The track started off by a little electronica loop, then I wanted to add a human presence, that’s when I decided to record an improvised choir with the 18 dancers I was working with. I wanted to make the track sound ample, epic, like large countryside landscapes.

10. Babel:

I wanted to translate an energy, a feeling of urgency just with organic sounds of violins and synthesizers. The first demo had a cinematic side to it that I liked, but it was when I took part in the first rehearsals that I understood the direction "Babel" was going to take. It marks a transition in the narration of the show, the passage from a slow and hard moment to a solar moment, a positive energy where the bodies rise up in an anarchic and combative movement.

11. Esperanza:

With "Esperanza," I wanted to make a track that would be solar and optimistic, which lift you, encourages you to rise, to fight, to see things in a positive light. I see this as a little spark that can restart a nearly extinct fire. During the intro one can hear the footsteps of the dancers of the Ballet National de Marseille walking in rhythm and giving a quasi-military pace to the track. I like the fighting spirit this pace gives the track.

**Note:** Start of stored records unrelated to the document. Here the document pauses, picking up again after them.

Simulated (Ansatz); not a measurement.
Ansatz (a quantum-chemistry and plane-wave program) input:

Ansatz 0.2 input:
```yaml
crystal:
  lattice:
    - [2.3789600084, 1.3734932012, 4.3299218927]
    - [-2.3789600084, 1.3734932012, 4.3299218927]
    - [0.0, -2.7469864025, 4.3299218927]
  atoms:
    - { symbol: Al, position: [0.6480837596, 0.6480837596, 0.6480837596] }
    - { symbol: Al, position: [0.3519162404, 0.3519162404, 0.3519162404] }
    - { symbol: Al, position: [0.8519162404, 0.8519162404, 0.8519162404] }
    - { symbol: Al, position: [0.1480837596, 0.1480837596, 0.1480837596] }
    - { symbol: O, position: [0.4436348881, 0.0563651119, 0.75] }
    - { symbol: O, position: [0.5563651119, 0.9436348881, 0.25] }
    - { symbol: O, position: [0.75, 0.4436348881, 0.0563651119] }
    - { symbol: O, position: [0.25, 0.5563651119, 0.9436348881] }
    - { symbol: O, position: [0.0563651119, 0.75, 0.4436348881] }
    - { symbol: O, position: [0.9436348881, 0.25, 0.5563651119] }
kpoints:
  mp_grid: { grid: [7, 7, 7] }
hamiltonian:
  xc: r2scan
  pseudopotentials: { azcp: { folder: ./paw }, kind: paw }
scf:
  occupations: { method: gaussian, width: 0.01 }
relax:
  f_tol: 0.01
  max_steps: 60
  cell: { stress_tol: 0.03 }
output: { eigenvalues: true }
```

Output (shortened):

With the current crisis, we hear a lot that the world will never be the same. I agree with this sentiment and hope sincerely that a better world can come out of it. "Esperanza" is my tribute to this army of salvers, those who are fighting for a better world.

12. Raverie:

The title is a French contraction between “rave” and “rêve” (dream). It’s when music brings you into a sort of trance and opens new doors of perception. It’s probably the dark counter-side of the track “Nouveau Monde,” it’s going in a kind of hypnotic trance that could last forever. The show at the Theatre du Chatelet starts off with a 30-minute version of that song. When I composed the album, I made different versions of 8 and 12 minutes. I like the feeling of losing the landmark.

13. Solastalgia:

Solastalgia is a state of distress caused by deep environmental changes; it’s a sort or eco-anxiety. Some people feel helpless and start suffocating seeing the world fall apart. Solastalgia goes hand in hand with collapse theories. Some people think, “the place where I grew up and where I want my kids to grow up is falling apart, and there’s nothing I can do about it.” Solastalgia usually translates by sadness, anxiety, insomnia, anorexia or depression.

When I recorded the choir for “Human,” the voice of one of the dancers stuck out. It inspired me to do a track in the vein of Brian Eno or Cliff Martinez. I wanted a mix of softness and the nostalgia of disappearing nature, Myrto’s voice sounds like a mystical communion with elements, like she’s communicating with another dimension. I wanted to close the album on a soft note, leaving the interpretation to the listener: is it sad or positive?